From a Movie to a Hangover – A Wikipedia adventure

At the tender age of 8, a friend of mine that shall remain anonymous invented the portable encyclopedia.

Several years before the personal computer era and two decades before the world wide web era, my school friend discovered that with the aid of a pair of scissors every homework would be a cinch: he’d simply cut out the references from his dad’s leather-bound encyclopedia – text, charts, images and all – and glued them on his homework book.

He never failed to get an “A” for his work. Not sure if his dad ever found out about the missing pages of his precious encyclopedia. Hopefully my school friend is still alive 🙂

Wikipedia is a useful tool not only due to the sheer amount of encyclopedic content it offers for free, but also because of the active references of hypertext linking. One can start searching for something and end up somewhere else within minutes.

While this might be bad when doing research, it definitely doesn’t hurt as a form of “surfing” entertainment.

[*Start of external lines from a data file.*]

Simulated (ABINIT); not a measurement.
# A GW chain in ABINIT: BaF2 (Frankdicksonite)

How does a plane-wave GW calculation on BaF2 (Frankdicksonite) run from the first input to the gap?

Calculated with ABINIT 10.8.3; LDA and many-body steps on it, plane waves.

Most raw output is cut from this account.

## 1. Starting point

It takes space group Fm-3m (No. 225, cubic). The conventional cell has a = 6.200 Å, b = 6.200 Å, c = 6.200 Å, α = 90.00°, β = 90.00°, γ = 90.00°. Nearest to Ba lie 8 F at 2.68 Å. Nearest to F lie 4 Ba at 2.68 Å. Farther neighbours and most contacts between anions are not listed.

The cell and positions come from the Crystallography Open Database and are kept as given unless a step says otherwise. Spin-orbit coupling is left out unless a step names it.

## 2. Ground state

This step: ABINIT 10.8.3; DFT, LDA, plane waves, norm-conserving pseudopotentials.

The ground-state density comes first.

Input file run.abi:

So tonight, I ended up having a “hangover” after a watching a movie. Here’s what happened, in reverse order:

Oddly, the word “hangover” initially meant “unfinished business”:
http://en.wikipedia.org/wiki/Hangover

I jumped to that entry after reading about the Katzenjammer Kids cartoon:
http://en.wikipedia.org/wiki/Katzenjammer_Kids

…and the reference to “hangover” and the “katzenjammer kids” was also linked to from Charlie Chaplin’s movie “The Great Dictator”:
http://en.wikipedia.org/wiki/The_Great_Dictator

Which I visited after reading about Jack Oakie, American actor who played Benzino Napaloni (parody of Benito Mussolini) in “The Great Dictator”:
http://en.wikipedia.org/wiki/Jack_Oakie

I ended up at Benito Mussolini’s biography:
http://en.wikipedia.org/wiki/Benito_Mussolini

….having gone through the list of people that made the Time magazine’s cover in the 1920’s:
http://en.wikipedia.org/wiki/List_of_People_on_the_Cover_of_Time_Magazine:_1920s

…which I visited after reading about Leo Baekland, inventor of the bakelite plastic, who made Time magazine’s cover:
http://en.wikipedia.org/wiki/Leo_Baekeland

…and ended up there after reading about the wife of Leo Baekland’s grandson, Barbara Daly Baekland:
http://en.wikipedia.org/wiki/Barbara_Daly_Baekeland

It all started after I read about the movie “Savage Grace” that I watched tonight:
http://en.wikipedia.org/wiki/Savage_Grace

By the way, Julianne Moore is stunning.